And since it looks as if Firefox has more robust and flexible security options, along with the ability to handle the updated TiddlyWiki, I'm seriously thinking of switching back to Firefox as my default browser.

Meanwhile, during the time my system was down, I did a lot of work on the game world. I have basically abandoned OpenD6, basically because without previous experience with it, I'm still not getting a warm and fuzzy feeling about designing an extensive game world around mechanics that I'm not comfortable with.

Which means I've jumped into Champions with both feet. I've designed several NPC's using the 4th Edition book, which isn't quite as simple as I was hoping to go, but at the same time, it's all in one book and not 5th Edition, which made several changes I wasn't comfortable with (and also had approximately 100 pages of errata on the Hero website, so I feel as if I can't really trust anything in the book).

But as I've worked through the process, I've gone through a shift in attitude. At first, it was wonderful to get back into the Champions mindset, like slipping on comfy old clothes you haven't worn in a long time. I know how things work, I have the points costs memorized for a lot of stuff, and I've designed so many characters with exotic powers that the design process has become really intuitive.

On the other hand, as I've worked through several characters in a row, I'm starting to chafe again at how complicated everything is. So I'm looking more seriously at the "design my own system" idea.

There is a whole movement of people who are playing Old-School Advanced Dungeons and Dragons, or retro-clones like Labyrinth Lord and Pathfinder. What I'm thinking of doing is basically taking Champions and cutting it down to a simpler core, retaining the things I like--the simple, scalable building blocks of 5 pts. per d6 and the one-roll, mostly chartless attack/skill resolution, the variety, flexibility and unique flavor of the speed chart--while getting rid of the things I don't--the complex math for advantages and limitations, the necessity of building everything with points, the large number of stats and the fiddly breakpoints, the complicated nature of a twelve-segment speed chart.

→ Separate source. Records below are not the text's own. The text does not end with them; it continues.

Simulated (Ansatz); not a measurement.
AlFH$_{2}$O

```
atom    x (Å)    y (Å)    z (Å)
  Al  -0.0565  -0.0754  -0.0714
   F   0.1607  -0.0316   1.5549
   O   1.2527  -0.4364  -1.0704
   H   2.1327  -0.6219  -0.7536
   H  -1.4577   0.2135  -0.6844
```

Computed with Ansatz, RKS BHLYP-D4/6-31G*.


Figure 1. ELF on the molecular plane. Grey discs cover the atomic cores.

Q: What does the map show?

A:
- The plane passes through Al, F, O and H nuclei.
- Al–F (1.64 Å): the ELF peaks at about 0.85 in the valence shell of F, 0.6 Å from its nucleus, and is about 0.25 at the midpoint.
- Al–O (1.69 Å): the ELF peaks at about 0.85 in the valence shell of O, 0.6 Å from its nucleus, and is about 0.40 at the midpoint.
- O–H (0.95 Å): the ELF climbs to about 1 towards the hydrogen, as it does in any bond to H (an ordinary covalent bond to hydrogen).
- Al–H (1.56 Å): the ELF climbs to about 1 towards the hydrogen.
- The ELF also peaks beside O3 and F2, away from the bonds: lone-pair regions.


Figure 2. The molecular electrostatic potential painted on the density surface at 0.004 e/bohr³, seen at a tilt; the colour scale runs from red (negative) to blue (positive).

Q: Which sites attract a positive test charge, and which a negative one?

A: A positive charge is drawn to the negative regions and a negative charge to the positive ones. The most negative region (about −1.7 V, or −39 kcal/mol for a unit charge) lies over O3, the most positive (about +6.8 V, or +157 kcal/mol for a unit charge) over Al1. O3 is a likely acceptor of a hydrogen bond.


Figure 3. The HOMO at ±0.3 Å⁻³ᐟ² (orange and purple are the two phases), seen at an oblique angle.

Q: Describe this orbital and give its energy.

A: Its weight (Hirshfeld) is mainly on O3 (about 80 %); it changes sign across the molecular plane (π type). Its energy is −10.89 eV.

I don't know if I will actually go through with it. Hard enough to create a game world from scratch, but then to try to run it with an essentially un-playtested set of rules? The good part is that the people I play with are a pretty fun and flexible bunch, smart and articulate. So it wouldn't be like some of my previous GM'ing experiences, where I'm fighting with both the system and the players.

I hope.

And really, I've got a lot of time to mess with this. I don't anticipate trying to run this until the Atlantis game has run its course, and it seems to have a lot of fuel left in its tank. We're all having a blast, and there looks to be a lot of story left to play out.